The export feature is equally valuable, particularly when content creators need to share their work with clients or collaborators who are not using their HAT.
By exporting the document to a commonly used format like PDF or Markdown file, the writer can ensure that both the client and external collaborators, such as freelance writers and contracted SMEs, can access and read the content without any compatibility issues.
This also comes in handy when you need to print hard copies of some documents, whether for reference when offline or as part of the package your tech product is sold in.
In summary, the import/export feature provides document creators the flexibility and freedom to seamlessly work with different file formats and tools, thus saving them time and effort.
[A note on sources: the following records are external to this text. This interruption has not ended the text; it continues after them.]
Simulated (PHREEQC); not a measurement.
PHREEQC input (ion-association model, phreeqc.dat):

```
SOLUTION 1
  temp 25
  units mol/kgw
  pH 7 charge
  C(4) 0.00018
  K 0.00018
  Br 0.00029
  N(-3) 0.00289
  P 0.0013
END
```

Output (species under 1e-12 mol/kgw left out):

This critical feature l protects the security of sensitive and proprietary information when creating and managing technical documentation, prevents unauthorized access, and minimizes the risk of unwanted modifications or deletions.
To ensure this, the access control feature should offer public access control and role-based access control.
With public access control, you’re ensuring that some parts of your online documentation database (i.e., knowledge base) and the information in them can be accessed only by authorized individuals.
This is particularly useful when you want to share some—not all—of your documentation with outside parties involved in creating, managing, or updating documentation (freelancers, SMEs) or interested parties such as investors, partners, and potential clients.
Public access control can be ensured in several ways, for example, by sending the authorized user a magic link they can use to access specific documentation.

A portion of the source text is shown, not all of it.